I watched more C-SPAN into the wee hours Thursday than I’d watched ever before. My main purpose was to be “there” when Congress certified the election of Joe Biden, but along the way I was fascinated by the rhetoric.
The senators and representatives often quoted from Abraham Lincoln. I, for one, can never get enough Lincoln, but I was infuriated when Republicans trying to subvert the election twisted sacred words for their dark purposes. I didn’t hear anyone repeat, however, the words of Lincoln that came to my mind when watching the vandalism of the Capitol. Those words are these, from the Second Inaugural Address:
“Yet, if God wills that it continue until all the wealth piled by the bondsman’s two hundred and fifty years of unrequited toil shall be sunk and until every drop of blood drawn with the lash shall be paid by another drawn with the sword as was said three thousand years ago so still it must be said ‘the judgments of the Lord are true and righteous altogether.’”
Lincoln was reminding the nation that the Civil War was the price they, both North and South, were paying for centuries of slavery.

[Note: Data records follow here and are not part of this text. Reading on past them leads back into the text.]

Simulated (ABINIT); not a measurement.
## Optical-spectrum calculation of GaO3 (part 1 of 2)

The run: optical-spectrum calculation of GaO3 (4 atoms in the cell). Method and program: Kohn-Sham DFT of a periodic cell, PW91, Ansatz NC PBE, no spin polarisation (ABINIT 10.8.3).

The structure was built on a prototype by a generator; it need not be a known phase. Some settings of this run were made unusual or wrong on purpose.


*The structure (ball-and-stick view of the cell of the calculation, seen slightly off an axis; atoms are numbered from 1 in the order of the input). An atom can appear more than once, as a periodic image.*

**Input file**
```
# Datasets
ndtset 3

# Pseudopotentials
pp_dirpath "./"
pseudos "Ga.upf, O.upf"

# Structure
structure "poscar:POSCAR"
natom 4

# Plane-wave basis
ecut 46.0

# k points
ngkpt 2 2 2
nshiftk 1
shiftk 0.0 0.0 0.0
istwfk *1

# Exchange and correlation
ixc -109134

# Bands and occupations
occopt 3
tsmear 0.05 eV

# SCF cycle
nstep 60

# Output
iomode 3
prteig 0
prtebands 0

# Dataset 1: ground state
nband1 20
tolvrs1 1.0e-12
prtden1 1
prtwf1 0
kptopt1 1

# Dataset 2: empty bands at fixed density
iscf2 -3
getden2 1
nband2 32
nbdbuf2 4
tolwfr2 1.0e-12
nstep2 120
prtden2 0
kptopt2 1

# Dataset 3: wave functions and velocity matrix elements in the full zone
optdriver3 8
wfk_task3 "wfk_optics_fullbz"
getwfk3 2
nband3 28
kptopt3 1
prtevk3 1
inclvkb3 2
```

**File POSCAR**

The storming of the Capitol, the breaching of the portals of liberty, democracy, and law, was the price we all paid for a society and a culture and a politics that allowed, and that perhaps made inevitable, a criminal charlatan, a wannabe dictator, to become president. I have my views as to how our society, culture and politics became what they are, and who is to blame and in what degree, but that’s beside the point. As Lincoln also said in the Second Inaugural, “let us judge not that we be not judged.”
The issue is what to do. I see two necessary courses of action, one of which I’ll write about now, one I’ll write about in my next blog in a day or two.
The first necessary step is prosecuting the perpe-traitors, all of them who can be identified, to, and let’s mean it for once, the full extent of the law. That won’t be enough, however. We must continue to use the law to suppress political violence, which in this country has nearly always come from the Right. I am hopeful this will happen.
On Thursday, the day after the attack on our government, President-Elect Biden introduced Merrick Garland to be the next Attorney General. In his remarks, Biden reminded us of a historical fact that he and Garland had just been discussing, namely that the Department of Justice (DOJ) was only established in 1870, specifically because the federal government now needed prosecutors to protect the federal rights enshrined in the three post-Civil War constitutional amendments. This effort tragically ceased with the Compromise of 1877 and Supreme Court decisions that handed the fruits of the North’s victory in the war over to the South.
The Civil Rights Act of 1957 is not as well remembered as the stronger legislation of the ’60s, but it did create the Civil Rights Division in the DOJ. This was a return to the DOJ’s original purpose, and federal prosecutions were crucial in marginalizing and to great extent crushing the KKK and similar white terror groups, as well as protecting voting and civil rights. This effort faltered in recent years with more conservative Republican administrations and with their Federalist Society judges coming to dominate the courts. (The Supreme Court’s decision to eviscerate the Voting Rights Act was particularly damaging.) This path, of course, reached the nadir with Trump, who has positively encouraged right-wing vigilantes and militias.
While he is best known for his doomed nomination to the Supreme Court, as a federal prosecutor Merrick Garland supervised the prosecution of the Oklahoma City bombers (remember, another attack on a federal building). We can be hopeful that he understands the crucial role the DOJ will play. As is often said these days, “elections have consequences.” Attacking elections must have consequences as well.
In the meantime, until Jan. 20, the FBI has vowed to track down and prosecute every criminal who invaded the Capitol on Wednesday. They need to do so, and to start at the top.
I hated the Trumpian cheer “lock her up,” and so I never liked the idea of prosecuting Trump once he was out of office. That was then, this is now. With this attack on democracy, I’ve changed my mind. When you look not only at Trump’s speech on Wednesday to the mob, but also at all the tweets he sent in December telling his followers to come to Washington on the very day that Congress would be certifying the election, the evidence indicates that he intended to incite the riot that took place for the purpose of disrupting the transfer of power.
A riot that resulted in the death of a police officer. Accessory to murder?
Prosecute the perpe-traitors.
Thanks for reading. Stay safe, and take care.